DURHAM, N.C. (WNCN) — A family is continuing its fight for justice after a 26-year-old Duke University employee was killed in a Durham car crash almost two years ago.
Daniel Joseph Watt was thrown from a ride-share vehicle and died after it was rear-ended on the Durham Freeway back in 2021.
Family and friends took to the Durham County Courthouse Thursday, only to find that they must wait for a final decision in the case.
Watt wasn’t only working at Duke as a residence coordinator. His brother, Eugene, says he did plenty to uplift the community.

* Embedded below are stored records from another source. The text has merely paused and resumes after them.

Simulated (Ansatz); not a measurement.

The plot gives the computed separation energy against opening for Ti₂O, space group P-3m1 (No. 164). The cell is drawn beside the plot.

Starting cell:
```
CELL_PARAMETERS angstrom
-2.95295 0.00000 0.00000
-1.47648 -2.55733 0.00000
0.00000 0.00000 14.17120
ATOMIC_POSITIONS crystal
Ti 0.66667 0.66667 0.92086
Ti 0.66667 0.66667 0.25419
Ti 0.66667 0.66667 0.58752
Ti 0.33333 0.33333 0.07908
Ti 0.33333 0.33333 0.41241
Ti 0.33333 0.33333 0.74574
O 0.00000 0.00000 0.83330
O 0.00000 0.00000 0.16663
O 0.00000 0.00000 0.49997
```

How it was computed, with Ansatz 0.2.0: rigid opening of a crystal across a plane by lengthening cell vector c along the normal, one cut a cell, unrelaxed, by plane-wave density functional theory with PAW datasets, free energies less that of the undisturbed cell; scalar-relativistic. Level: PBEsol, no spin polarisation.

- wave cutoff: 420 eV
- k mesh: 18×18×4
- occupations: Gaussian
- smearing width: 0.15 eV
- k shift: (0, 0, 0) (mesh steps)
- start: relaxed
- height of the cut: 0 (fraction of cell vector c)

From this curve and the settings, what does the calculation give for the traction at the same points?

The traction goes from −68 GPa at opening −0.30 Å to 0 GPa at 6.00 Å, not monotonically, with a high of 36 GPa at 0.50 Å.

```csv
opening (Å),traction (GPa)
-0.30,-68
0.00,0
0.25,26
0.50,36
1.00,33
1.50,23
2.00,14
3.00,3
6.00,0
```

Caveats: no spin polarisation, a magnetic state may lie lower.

“He was an amazing person,” Eugene said. “He is loving. He is caring. He is a community-based person. My brother, Daniel Joseph Watt, was murdered by someone who was driving at 143 miles per hour at a reckless speed in a very large vehicle.”
On Thursday, defendant Gregory Allen Coley made his latest court appearance. The Durham man was originally charged with second-degree murder, but is now facing the possibility of a lesser charge: felony death by motor vehicle.
That’s the result of a plea deal with the district attorney’s office.
“It was done behind the backs of this family,” Mothers Against Drunk Driving Victim Services Manager Kimberly Cockrell said. “That is atrocious. And it’s actually setting precedence of how [the D.A.] is running her office.”
Defense attorney Julian Hall said his client is facing five to six years with a potentially lesser charge.
“There will be punishment, however, that punishment should be tempered with justice and mercy,” Hall said. “And it should be likened to what’s happening in our surrounding counties.”
Brought into court Thursday, the judge said he wasn’t willing to “entertain a plea deal.” The prosecution requested the case be placed on the July calendar.
The district attorney’s office tells CBS 17 it won’t be making any statements until the case is closed.
“If this case, 143 miles per hour, driving that vehicle at that time of night with that blood alcohol content doesn’t meet the statute for [second-degree] murder, then what does?” Eugene Watt said.
Eugene said he’s worried about what other judges will decide, as the court proceedings will continue in the near future. At that time, the plea deal could be accepted.
According to the defense, Coley is remorseful and has talked with children to raise awareness about impaired driving. Hall also said the second-degree murder charge could place Coley in jail for 12 to 14 years.